By Michael Rossi
Hell in a Handbag Productions returns to the stage, marking its 20thAnniversary Season with new and familiar works that embrace Handbag’s mission of the preservation and celebration of camp and parody – exactly what we need right now! Tickets
Whatever Happened to Christmas Joan?
Joan Crawford was never really Joan Crawford. The legendary actress, born into Midwestern obscurity as Lucille LeSueur, was told by MGM Studios that her name was too close to ‘sewer.’ They ran a contest to rename the ingenue. Lucille thought ‘Crawford’ was too close to crawfish, but she was less worried about losing a name than never making one for herself.

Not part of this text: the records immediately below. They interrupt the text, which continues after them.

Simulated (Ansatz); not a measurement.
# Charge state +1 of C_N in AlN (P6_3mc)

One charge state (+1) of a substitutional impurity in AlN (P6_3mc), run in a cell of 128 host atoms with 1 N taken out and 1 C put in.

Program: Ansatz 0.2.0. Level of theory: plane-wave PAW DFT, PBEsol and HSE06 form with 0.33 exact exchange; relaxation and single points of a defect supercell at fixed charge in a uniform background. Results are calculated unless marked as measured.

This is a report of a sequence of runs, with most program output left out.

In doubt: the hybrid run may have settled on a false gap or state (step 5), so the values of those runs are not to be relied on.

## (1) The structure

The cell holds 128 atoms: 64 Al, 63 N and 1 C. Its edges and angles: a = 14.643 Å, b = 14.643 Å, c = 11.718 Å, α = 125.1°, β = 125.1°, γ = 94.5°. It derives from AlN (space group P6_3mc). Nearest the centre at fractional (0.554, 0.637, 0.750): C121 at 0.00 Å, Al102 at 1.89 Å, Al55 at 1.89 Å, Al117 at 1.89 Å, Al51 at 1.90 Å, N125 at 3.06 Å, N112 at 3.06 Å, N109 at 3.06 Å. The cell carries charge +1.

A clear-eyed survivor, Joan Crawford always knew how to make herself into whatever people wanted. She arrived in Hollywood with no training, a thick accent, and a childhood driven by poverty and abuse. She didn’t have ‘a look,’ so she invented one using her own makeup, caking foundation over her natural freckles. That she rose through a cutthroat studio system to build a four-decade career is a testament to her ambition and grit. Yet when she is remembered today, it is often for the bombast of the tell-all Mommy Dearest, penned by her adopted daughter Christine, later made into a kitschy vehicle for Faye Dunaway.
All of this is background to the restaging of Hell in a Handbag’s delightful musical spoof Christmas Dearest. The play, which tosses Dickens’ A Christmas Carol into a blender with a dozen or so Golden Age references, imagines a fading Crawford in the role of Scrooge. Now on the downside of her career, Joan (David Cerna) is mounting another comeback, this time in a gaudy nativity musical. But a lifetime spent fending off hacks, rivals, and her own aging have embittered Crawford, who takes it out on everyone around her, particularly her long-suffering assistant, Carol Anne (Ed Jones), and daughter, Christina (Mark Barty). Swaddled in her own entitlement and grievances, Joan is visited by three Christmas spirits (Tyler Anthony Smith, Danne W. Taylor, and Caitlyn Jackson) who show her visions of Christmases past, present, and future. Lessons are learned, Charlestons are danced, and little crippled boys are made to feel the magic of the holiday season. Also, there are puppets.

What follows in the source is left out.